I agree that less boilerplate would be nice, but I don't believe it
follows that we need an extension. An extension only makes sense if:

1. The pattern it's replacing is frequent enough to justify yet more
    complication in the language.
2. The pattern it's replacing is complex enough to justify yet more
    complication in the language.
3. The extension can actually replace the pattern.
4. The extension doesn't add even more:
     1. complexity
     2. inefficiency
     3. confusion; or
     4. danger.

I don't see this proposal satisfying even one of those requirements.

Yes, I provided a boilerplate-y solution... to /one specific form of the
problem/. The boilerplate I gave won't work generically. And even if it
could, it would require specifying so much detail (such as how to clean
up after each function) that you'd almost end up writing the same amount
of code.

Just consider this simple problem: You have a base class with a setup
function and paired cleanup function, and you want to specify that it's
only tail-extensible. (I've already pointed out that restricting it to
/only/ tail extensibility doesn't make sense, but let's put that aside
for now.) You want to extend that class and its setup function, which
means this:

struct base {
    tail_extensible void setup();
    head_extensible void cleanup();
    // etc.
};

struct derived : base {
    void setup() override;

    // etc.
}

This is basically just your motivating example restated.

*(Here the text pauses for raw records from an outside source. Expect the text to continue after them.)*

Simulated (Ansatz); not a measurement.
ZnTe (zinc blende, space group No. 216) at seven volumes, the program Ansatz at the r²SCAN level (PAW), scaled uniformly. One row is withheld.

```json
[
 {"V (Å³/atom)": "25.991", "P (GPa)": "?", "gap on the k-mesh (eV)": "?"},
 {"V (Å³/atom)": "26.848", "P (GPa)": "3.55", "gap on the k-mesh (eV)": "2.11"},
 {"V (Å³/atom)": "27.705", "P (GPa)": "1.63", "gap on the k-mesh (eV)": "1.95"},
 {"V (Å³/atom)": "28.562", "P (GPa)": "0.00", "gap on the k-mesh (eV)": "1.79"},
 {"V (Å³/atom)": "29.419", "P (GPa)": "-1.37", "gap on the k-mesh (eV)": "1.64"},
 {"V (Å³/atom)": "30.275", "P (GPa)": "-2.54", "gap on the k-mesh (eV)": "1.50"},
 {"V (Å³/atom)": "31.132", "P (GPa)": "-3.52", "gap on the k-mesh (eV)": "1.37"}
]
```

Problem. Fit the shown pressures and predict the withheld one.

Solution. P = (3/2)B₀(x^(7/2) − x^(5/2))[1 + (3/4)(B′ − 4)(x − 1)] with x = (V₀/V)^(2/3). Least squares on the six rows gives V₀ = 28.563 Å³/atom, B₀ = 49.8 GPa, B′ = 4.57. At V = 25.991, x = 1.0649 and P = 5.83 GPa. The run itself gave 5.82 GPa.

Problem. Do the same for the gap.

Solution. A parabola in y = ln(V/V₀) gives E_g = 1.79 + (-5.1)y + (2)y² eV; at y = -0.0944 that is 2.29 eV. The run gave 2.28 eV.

Okay, so let's actually try writing derived::setup():

void derived::setup()
{
    // Allocate some resources here.
}

Now, at the closing "}" in derived::setup(), this extension promises to
automatically call base::setup(). Cool. But then... base::setup() fails.

What happens to the resources allocated in derived::setup()? What
happens to derived's invariants?

If I have to manually call the base class function, this problem is trivial:

void derived::setup()
{
    // Allocate some resources with a RAII type like unique_ptr.
    auto resources = allocate_resources();

    // Do the base class setup.
    base::setup();
    // If this fails, resources are automatically released.

    // Everything worked, so store the allocated resources
    // in the object.
    this->_resources = std::move(resources);
}

But since the call is automatic and invisible, and happens at the
closing brace, how do I cleanup the work done in derived::setup() in the
event of base::setup() failing? A function try block? That might work
for a single point of failure (the call to base::setup()), but how would
you make that work generally?

> Even if you try to avoid most of the complications by restricting
> this to single inheritance and using /all/ noexcept functions...:
>
> struct base
> {
> virtual void setup(std::string) noexcept;
> virtual void cleanup() noexcept;
> };
>
> struct derived : base
> {
> void setup(std::string s) noexcept override
> {
> extension; // or whatever keyword or syntax
>
>
> None whatsoever -- extension is declared and determined in the base class.
>
>
>
> /* Expands to:
> base::setup(s); // s is copied, might throw
> */
>
> // etc., but if there are any errors, is base cleanup done?
> }
> };
>
> ... you can still end up with a surprise potential throw. Plus you
> still need to worry about doing the cleanup.
>
> I think that one of us misunderstood the concept of noexcept. At
> least, I don't understand yours.

Just because a function is noexcept, that doesn't mean that calling it
won't generate an exception:

auto foo(std::string) noexcept;

auto s = std::string{"some long enough string..."};
foo(s); // this line can throw

Because foo() takes a string by value, there's an invisible copy of s
into the function's argument stack. That copy can throw.

You can avoid/control that potential throw by doing the copy elsewhere:

auto foo(std::string) noexcept;

auto s = std::string{"some long enough string..."};

auto s2 = s; // this line can throw
foo(std::move(s2)); // this line CANNOT throw

So to restate the problem code:

struct base {
    tail_extensible void setup(std::string) noexcept {}
};

struct derived : base {
    void setup(std::string) noexcept override {}
};

Even though every function here is noexcept, and there are no visible
copies being made (the function argument isn't even named!), and there's
not a single statement in the body of derived::setup() (or
base::setup(), for that matter)... it could still throw, and then
presumably terminate.

An invisible, surprise termination would be bad enough, but there
doesn't seem to be any way to stop it. The problematic copies are all
invisible and inaccessible here. And a function try block won't work in
this case, for example.

Saying "it can be solved with the manual/boilerplate code, therefore
it's a solved problem" doesn't fly. With manual code, the pitfalls can
be avoided a multitude of ways, depending on what the code's needs are.
But there's no single solution that would work in all cases that you
could use the rule for what the extension should do. At least not that I
can see.

Received on 2019-05-19 18:52:22